-1

So I'm a newbie to machine-learning and i have been trying to implement gradient descent. My code seems to be right (I think) but it didn't converge to the global optimum.

import numpy as np
import pandas as pd
import matplotlib.pyplot as plt


def AddOnes(matrix):
    one = np.ones((matrix.shape[0], 1))
    X_bar = np.concatenate((one, matrix), axis=1)
    return X_bar


# Load data
df = pd.read_excel("Book1.xlsx", header=3)
X = np.array([df['Height']]).T
y = np.array([df['Weight']]).T

m = X.shape[0]
n = X.shape[1]
iterations = 30

# Build X_bar
X = AddOnes(X)

# Gradient descent
alpha = 0.00003
w = np.ones((n+1,1))
for i in range(iterations):
    h = np.dot(X, w)
    w -= alpha/m * np.dot(X.T, h-y)

print(w)

x0 = np.array([np.linspace(145, 185, 2)]).T
x0 = AddOnes(x0)
y0 = np.dot(x0, w)
x0 = np.linspace(145, 185, 2)

# Visualizing
plt.plot(X, y, 'ro')
plt.plot(x0, y0)
plt.axis([140, 190, 40, 80])
plt.xlabel("Height(cm)")
plt.ylabel("Weight(kg)")
plt.show()

Visualizing data

  • 3
    What's the question? There is no guarantee that GD will converge to the global optimum. – cheersmate Nov 06 '18 at 13:41
  • 1
    Getting to the global optima requires you to tune the two hyperparameters: the learning rate (alpha) and the number of iterations, have you done this? – Dr. Snoopy Nov 06 '18 at 13:49
  • I think with just 2 features there should be just 1 optimum, isn't it ? Or am I wrong ? – Ming Zheng Nov 06 '18 at 13:56
  • There can be many local optima depending on the data. Consider the function sin(x)*sin(y) for instance. – John Nov 06 '18 at 15:25
  • 1
    It may help to start by fitting two data points to a straight line, and after that works then try something more complex. – James Phillips Nov 06 '18 at 16:57
  • Possible duplicate of [gradient descent using python and numpy](https://stackoverflow.com/questions/17784587/gradient-descent-using-python-and-numpy) – Itamar Mushkin Jun 30 '19 at 05:28

1 Answers1

0

You are using Linear Regression with a single neuron, a single neuron can only learn a straight line irrespective of the dataset you provide, where W acts as slope , your network has learnt optimal W for your X such that WX gives minimal error.

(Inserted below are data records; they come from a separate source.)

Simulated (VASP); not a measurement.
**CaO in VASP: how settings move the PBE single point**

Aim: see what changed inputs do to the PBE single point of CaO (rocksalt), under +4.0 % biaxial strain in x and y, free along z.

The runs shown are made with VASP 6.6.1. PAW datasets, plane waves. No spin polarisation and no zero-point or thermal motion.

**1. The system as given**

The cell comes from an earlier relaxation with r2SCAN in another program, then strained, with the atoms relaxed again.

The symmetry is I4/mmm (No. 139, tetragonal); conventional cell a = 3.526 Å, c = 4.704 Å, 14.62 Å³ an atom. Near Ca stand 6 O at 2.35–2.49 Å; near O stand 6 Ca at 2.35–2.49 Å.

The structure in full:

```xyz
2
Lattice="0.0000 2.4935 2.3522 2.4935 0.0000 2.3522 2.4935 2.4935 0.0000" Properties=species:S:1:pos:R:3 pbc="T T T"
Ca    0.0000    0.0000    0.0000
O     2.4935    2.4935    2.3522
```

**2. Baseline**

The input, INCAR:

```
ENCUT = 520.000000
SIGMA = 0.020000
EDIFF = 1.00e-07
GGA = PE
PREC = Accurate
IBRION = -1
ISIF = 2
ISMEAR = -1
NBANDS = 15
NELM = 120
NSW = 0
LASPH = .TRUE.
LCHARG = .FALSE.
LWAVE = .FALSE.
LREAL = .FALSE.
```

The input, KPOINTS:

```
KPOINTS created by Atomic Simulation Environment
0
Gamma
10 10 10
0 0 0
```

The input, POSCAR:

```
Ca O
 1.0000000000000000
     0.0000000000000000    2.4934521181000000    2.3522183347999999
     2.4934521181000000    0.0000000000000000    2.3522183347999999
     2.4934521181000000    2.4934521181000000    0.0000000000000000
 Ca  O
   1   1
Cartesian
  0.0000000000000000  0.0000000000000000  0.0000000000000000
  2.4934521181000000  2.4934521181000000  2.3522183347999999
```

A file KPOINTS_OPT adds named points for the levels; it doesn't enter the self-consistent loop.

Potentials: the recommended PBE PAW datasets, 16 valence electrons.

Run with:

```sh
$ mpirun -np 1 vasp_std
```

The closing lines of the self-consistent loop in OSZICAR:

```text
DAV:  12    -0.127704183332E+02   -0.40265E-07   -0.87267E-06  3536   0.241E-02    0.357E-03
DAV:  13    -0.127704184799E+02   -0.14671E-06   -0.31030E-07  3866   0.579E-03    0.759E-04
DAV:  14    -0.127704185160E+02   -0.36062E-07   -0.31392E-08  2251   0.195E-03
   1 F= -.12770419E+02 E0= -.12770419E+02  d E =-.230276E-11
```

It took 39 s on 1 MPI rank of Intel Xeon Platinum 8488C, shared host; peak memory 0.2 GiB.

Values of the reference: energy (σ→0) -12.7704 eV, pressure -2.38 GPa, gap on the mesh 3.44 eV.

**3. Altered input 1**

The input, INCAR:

The scatter plot (red dot) of the output shows your dataset values, you can observe that , the dataset is not linear, so even if you train 1M times, the algorithm will never converge. But the learnt function is optimal for sure, as it is a straight line that has minimal error.

So , I recommed you to use multiple layers with non-liner activations like ReLu and Sigmoid. Use linear activation at output as you are predicting a real number.